Wednesday, November 24th, 2010

I’ve been watching my Twitter feed scroll by for the past week filled with descriptions of what people are making for Thanksgiving. When the majority of those you follow are food bloggers, it makes for some delectable tweet streams around the holidays. But I keep my distance from the dinner menu delirium because I’m not a traditionalist and we typically forgo turkey and friends in favor of a simpler meal. I’d rather spend my day outside skiing or hiking than inside preparing a giant meal that makes me sleepy. The thing is, I have a choice. There are a lot of people in this world who have no choice what they eat and even worse if they eat.

hunger is a reality for millions in this world

Last Thursday was my friend, Jennie Perillo‘s birthday. Jennie is so witty, smart, beautiful, hilarious, and kind. The woman has a heart of gold. On her birthday she emailed her friends and asked us to join her in closing the hunger gap – be it locally or globally or anywhere in between. Jennie is supporting Share Our Strength with a donation.

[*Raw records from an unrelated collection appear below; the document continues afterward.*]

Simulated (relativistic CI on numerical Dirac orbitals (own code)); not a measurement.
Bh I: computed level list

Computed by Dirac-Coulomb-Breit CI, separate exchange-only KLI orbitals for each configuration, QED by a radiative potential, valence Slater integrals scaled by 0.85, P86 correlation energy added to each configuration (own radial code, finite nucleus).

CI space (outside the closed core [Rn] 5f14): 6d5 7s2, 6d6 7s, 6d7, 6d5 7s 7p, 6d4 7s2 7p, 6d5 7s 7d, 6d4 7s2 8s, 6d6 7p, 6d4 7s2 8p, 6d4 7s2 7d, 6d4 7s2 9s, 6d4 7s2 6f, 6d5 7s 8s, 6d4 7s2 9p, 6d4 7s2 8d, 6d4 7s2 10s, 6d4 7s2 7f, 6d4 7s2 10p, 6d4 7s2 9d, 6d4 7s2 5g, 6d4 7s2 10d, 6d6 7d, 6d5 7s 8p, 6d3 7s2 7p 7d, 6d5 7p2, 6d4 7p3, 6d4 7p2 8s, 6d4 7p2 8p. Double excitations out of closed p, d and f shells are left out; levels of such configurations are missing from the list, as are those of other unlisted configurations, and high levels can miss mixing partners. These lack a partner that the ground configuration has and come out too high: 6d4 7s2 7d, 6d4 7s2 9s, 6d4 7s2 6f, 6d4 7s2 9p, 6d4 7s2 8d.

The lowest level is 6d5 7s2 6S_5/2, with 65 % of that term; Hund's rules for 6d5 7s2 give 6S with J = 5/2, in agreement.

Yes. Yes, of course. For me, with the luxury to choose what I eat on this Thanksgiving holiday and on every day, I also choose that someone else shall not go hungry. My hope is that my contribution to The Hunger Project will help find a sustainable solution to ending world hunger.

And you can join us. Donate to an organization of your choice or one that we are supporting. Visit Jennie’s site to find other participating food bloggers.

Thanksgiving is about what you are thankful for… and giving thanks. Thank you so much for reading.